It took months, if not years, for Portlanders to believe that the Pearl District franchise of Ohio's Fat Head's was an excellent brewpub and not an Applebee's with a fat Chaplin fetish.
But once licensing contracts expire, such crises of branding can be swiftly dealt with. After taking a week off to apply a fresh coat of paint and place a new neon sign on the corner, brewery owner Tom Cook reopened the former Fat Head's with most of the staffers intact, a simpler look and a new name: Von Ebert Brewing.

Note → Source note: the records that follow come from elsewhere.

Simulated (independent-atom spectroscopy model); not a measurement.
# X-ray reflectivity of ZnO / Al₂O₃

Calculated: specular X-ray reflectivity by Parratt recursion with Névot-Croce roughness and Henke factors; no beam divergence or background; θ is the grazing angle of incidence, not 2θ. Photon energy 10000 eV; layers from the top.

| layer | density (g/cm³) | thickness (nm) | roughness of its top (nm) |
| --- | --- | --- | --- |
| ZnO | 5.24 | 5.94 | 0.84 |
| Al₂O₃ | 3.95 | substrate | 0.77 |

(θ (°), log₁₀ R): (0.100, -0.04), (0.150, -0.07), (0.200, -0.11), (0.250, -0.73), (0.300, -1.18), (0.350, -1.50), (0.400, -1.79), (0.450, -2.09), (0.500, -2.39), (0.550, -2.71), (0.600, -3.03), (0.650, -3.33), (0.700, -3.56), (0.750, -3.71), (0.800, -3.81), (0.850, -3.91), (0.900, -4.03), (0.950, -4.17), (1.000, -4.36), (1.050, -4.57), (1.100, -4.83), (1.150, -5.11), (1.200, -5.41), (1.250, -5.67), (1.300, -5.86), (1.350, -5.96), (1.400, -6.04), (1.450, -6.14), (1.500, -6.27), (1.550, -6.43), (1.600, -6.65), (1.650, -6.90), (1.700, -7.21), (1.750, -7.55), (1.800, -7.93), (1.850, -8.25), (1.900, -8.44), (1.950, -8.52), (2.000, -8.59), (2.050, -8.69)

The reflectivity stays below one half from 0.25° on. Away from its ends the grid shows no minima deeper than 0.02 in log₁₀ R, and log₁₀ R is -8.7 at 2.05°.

Gray-blue paint and a Timbers banner replace big-headed branding on the walls of the hanger-style pub, with the effect of focusing more attention on the 10 barrel tank-to-tap brewery behind the ceiling-height interior windows.
As far as branding, Von Ebert has pretty much traded one gaudy decapitated noggin for another: A stuffed boar head named Ricardo now points the way to the restroom, and serves double duty as the company's mascot.
The opening-day beer pours are every bit as good as in the rust belt era, brewed by new head brewer Sean Burke—formerly of now-closed brewery the Commons—with the help of departing brewer Eric Van Tassel. A Battlestations! IPA offered the same tropical oomph that won the brewery the top two slots in WW's first-ever all-Portland IPA tasting—and uses the same hops as the winning beer, Semper FiPA.
But Burke has also slipped in a few eye-poppingly good German recipes in place of the previous, gaudy Midwestern counterparts: Goodbye cloying blueberry ale, hello clovey German hefeweizen. Von Ebert is also pouring numerous special barrel projects like "Annabeth," a silky blond oatmeal stout that resided in a Burnside Bourbon barrel.
The food hasn't dropped in calories, but it has a less laminated aesthetic on its new metal platters. Massive smoked wings (six for $15.50) and a giant pretzel ($10.50) remain rightfully unchanged, but homy new cuts like a Gouda-stuffed Adult Grilled Cheese ($12) make a good thing better.